Method of Power Series¶

Lots of ODE cannot be sovled using elementary integration method, so we have to give up solution of finite form and try to find solution of infinite form, like series.

To have a more global understanding, we focus on

\[ \begin{equation} \frac{d \pmb{y}}{dx}=\pmb{f}(x,\pmb{y}), \quad \pmb{y}(x_0)=\pmb{y}_0 \label{eq-cauchy} \end{equation} \]

where \(\pmb{f}(x,\pmb{y})\) is analytic on region \(R\subset \mathbb{R}\times \mathbb{R}^n\), i.e.

\[ \pmb{f}(x,\pmb{y})=\sum_{i,j_1,j_2,\cdots,j_n=0}^\infty \pmb{a}_{i{j_1}{j_2}\cdots{j_n}}(x-x_0)^i(y_1-y_{10})^{j_1}\cdots(y_n-y_{n0})^{j_n} \]

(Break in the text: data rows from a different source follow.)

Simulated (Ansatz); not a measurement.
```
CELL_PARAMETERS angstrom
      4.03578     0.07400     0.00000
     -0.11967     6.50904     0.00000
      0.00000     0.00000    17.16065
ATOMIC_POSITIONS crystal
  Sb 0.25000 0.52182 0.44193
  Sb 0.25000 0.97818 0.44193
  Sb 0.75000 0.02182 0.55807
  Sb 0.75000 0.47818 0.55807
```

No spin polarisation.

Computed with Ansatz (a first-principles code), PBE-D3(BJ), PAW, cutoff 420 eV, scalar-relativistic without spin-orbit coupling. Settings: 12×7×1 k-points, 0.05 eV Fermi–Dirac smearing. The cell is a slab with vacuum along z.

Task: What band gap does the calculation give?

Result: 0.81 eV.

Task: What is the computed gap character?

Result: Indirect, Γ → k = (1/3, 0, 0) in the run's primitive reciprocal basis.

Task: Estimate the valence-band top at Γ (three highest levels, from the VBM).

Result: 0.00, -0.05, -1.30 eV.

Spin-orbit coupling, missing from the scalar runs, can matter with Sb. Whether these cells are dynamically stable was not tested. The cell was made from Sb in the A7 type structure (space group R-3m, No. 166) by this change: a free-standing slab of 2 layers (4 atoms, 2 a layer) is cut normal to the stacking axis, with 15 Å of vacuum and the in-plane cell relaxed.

where \(\pmb{a}_{i{j_1}{j_2}\cdots{j_n}}\in \mathbb{R}^n\).

To simplify the notation, we denote \(\pmb{j}=(j_1,j_2,\cdots,j_n)\), and

\[ (\pmb{y}-\pmb{y}_0)^{\pmb{j}}=(y_1-y_{10})^{j_1}\cdots(y_n-y_{n0})^{j_n} \]

denote

\[ \sum_{i=0,\pmb{j}=0}^\infty=\sum_{i,j_1,j_2,\cdots,j_n=0}^\infty \]

Since \(\pmb{f}(x,\pmb{y})\) is analytic with respect to \(\pmb{y}\), so by Picard Theorem, there exists only one solution. Now the question is, to prove that the solution is analytic, i.e. \(\exists \delta>0\), s.t. \(x\in O_\delta(x_0)\)

\[ \pmb{y}(x)=\sum_{k=0}^{\infty}\pmb{c}_k(x-x_0)^k \]

where \(\pmb{c}_k=(c_{n1},c_{n2},\cdots,c_{nk}) \in \mathbb{R}^n\).

Excellent Series¶

To prove that the solution is analytic, we have to use a method of proof, that is, using Excellent Series.

Definition of Excellent Series

Assume there are two power series

\[ \begin{equation} \sum_{i=0.\pmb{j}=0}^\infty a_{i\pmb{j}}(x-x_0)^i(\pmb{y}-\pmb{y}_0)^{\pmb{j}} \label{series1} \end{equation} \]

and

\[ \begin{equation} \sum_{i=0.\pmb{j}=0}^\infty A_{i\pmb{j}}(x-x_0)^i(\pmb{y}-\pmb{y}_0)^{\pmb{j}}. \label{series2} \end{equation} \]

If \(A_{i\pmb{j}}>0\) and they satisfies

\[ |a_{i\pmb{j}}|<A_{i\pmb{j}}, \quad \forall i,\pmb{j} \]

Then we call series \(\ref{series2}\) is an excellent series of series \(\ref{series1}\). If series \(\ref{series2}\) converges on closed region

\[ \{(x,y): |x-x_0|\leq \alpha,|\pmb{y}-\pmb{y}_0|\leq\beta\} \]

then we call its summing function \(\pmb{f}(x,\pmb{y})\) is an Excellent function of series \(\ref{series1}\).(note that in this case, series \(\ref{series1}\) also converges)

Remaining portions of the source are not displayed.